Introducing: Dan Rees, Artie Vierkant and Jean- Baptiste Bernadet
Guy Hepner is please to introduce emerging artists Dan Rees, Artie Vierkant and Jean- Baptiste Bernadet, now available for purchase.
Dan Rees is a multi-disciplinary artist whose work spans across a variety of mediums. Born in the United Kingdom, Rees currently lives and works in Berlin and is most known for his conceptually oriented abstract paintings that often work in dialogue with existing art. Many of Rees works suggest social and political components through aspects that speak to his Welsh heritage and middle class upbringing.
Shaker Peg Painting comes from a series of work which Rees completed in 2011. The series saw monochromatic canvas mounted onto shaker peg rails at various heights displayed around a gallery space. This piece engages both process-driven and concept-based approaches to art making.
Artie Vierkant’s work centers on the interaction between the physical and digital entities of art. Born in Minnesota, Vierkant currently lives and works in New York and has been credited for leading debates related to both the development of art in a ‘post internet’ age and to its contemporaneous intellectual property rights.
His Image Object series started in 2011 and has become a continually ongoing project for the artist. This series explores the importance of how art can be represented across different media, by creating works that exists somewhere between physical sculptures and altered documentation images. “Each piece begins its life as a digital file, of which countless variations exist. These are then rendered as UV prints on dibond and precision-cut to the form of the piece to create photographic prints with the depth and presence of a sculpture.”
French born artist Jean- Baptiste Bernadet is an emerging artist with alluring style. Now based in Brussels, Bernadet is known for exploring paintings many dialects. It is evident that Bernadet is fluent in many styles- minimal, monochromic, gestural, impressionistic, as his works aim to challenge the viewer’s perception of color, shape and focus in several different ways.

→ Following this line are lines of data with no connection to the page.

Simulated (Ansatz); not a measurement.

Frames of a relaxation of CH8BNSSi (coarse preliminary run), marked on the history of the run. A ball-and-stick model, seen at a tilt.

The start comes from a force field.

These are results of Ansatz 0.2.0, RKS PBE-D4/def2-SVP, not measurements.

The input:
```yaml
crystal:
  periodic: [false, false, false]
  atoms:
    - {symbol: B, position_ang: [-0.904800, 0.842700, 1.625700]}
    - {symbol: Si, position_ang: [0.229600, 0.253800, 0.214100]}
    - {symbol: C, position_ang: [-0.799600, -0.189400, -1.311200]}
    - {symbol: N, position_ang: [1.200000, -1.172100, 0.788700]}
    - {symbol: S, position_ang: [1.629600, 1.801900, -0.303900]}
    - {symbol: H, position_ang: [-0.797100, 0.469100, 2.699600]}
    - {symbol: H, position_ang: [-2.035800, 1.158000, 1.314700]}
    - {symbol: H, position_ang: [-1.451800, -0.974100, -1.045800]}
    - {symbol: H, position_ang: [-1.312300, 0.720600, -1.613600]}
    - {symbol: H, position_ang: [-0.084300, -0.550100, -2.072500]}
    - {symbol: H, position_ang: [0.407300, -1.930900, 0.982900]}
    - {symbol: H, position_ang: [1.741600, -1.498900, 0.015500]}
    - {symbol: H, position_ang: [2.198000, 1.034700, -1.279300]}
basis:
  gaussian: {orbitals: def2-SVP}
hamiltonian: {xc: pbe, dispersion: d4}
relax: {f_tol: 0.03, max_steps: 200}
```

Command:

Untitled (Retour) and Untitled (Fugue XXVII) amplify Bernadet’s approach to painting which sees him attack the canvas to create a fugitive sense of perception and memory. His process of building up the canvas using thin brush strokes, both progressively and systematically, prevent the viewers eye from locating any points of focus. These repeated marks work together to create an effect that move between the recognizable and the abstract.